More than 175 years later, there’s a new struggle for control of the Alamo.

Earlier this year, the State of Texas cancelled its contract with the Daughters of the Republic of Texas to manage the Alamo. The DRT, a group made up of women who can trace their ancestry to early supporters of an independent Texas, had been taking care of the site for about a century. But the state cited numerous problems – including poorly cared for buildings and poor money management.

Just before the state cancelled its contract with the DRT, it hired Becky Dinnin as the Alamo’s new director. One of the biggest parts of Dinnin’s job is to lead an enormous fundraising campaign for the Alamo.

Still, she emphasizes there’s a more important goal than making money.

“This is really about telling the story of the Alamo — certainly we want it to operate in the black — but our goal is not revenue,” Dinnin says.

She says there will never be a fee to enter the Alamo itself but it could cost something to visit a future museum. A museum at the site is a requirement of the recent donation of the largest private collection of Alamo artifacts, gifted to Texas by British rocker — and Texas history enthusiast — Phil Collins.
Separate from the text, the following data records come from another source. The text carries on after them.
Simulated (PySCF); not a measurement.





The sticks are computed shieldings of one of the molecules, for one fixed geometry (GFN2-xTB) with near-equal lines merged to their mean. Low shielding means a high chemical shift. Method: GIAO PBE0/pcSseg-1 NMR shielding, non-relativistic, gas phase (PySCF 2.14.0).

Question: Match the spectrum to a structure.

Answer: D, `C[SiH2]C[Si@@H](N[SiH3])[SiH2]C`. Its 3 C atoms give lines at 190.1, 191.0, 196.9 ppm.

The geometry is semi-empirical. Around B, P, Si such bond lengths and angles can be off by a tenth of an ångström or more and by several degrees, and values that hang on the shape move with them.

“Maybe that’s a little bit of what sparked it, maybe that was a great kick in the pants that (Collins) gave to all of us to say, now is the time to do the right thing for the Alamo,” Dinnin says.

And that brings us back to the Daughters of the Republic of Texas. Though the group has given up its fight to remain the Alamo’s caretakers, the DRT is concerned about the idea of charging any visitor fees. And the DRT is not letting the state have more than 38,000 documents it has collected related to Alamo and Texas history. In fact, the DRT has filed a lawsuit to that effect.

“The lawsuit basically says that the Daughters own the collection at the library that is on the Alamo complex. The State of Texas has taken the position that the collection belongs to the State of Texas unless the Daughters can prove otherwise,” DRT’s lawyer Lamont Jefferson says.

The DRT says it’s worried the Alamo will become too commercial. The group’s president has said she doesn’t want it to become Disneyland. Director Becky Dinnin says the Alamo won’t become Disneyland, but may become more like another other U.S. historical site.

“For people who’ve been to see the Liberty Bell in Philadelphia, similar to what they have re-done that space,” Dinnin says.

Though Texas and the Alamo’s new leadership envision a new future for the historical site, one thing will never change: “You will always remember the Alamo.”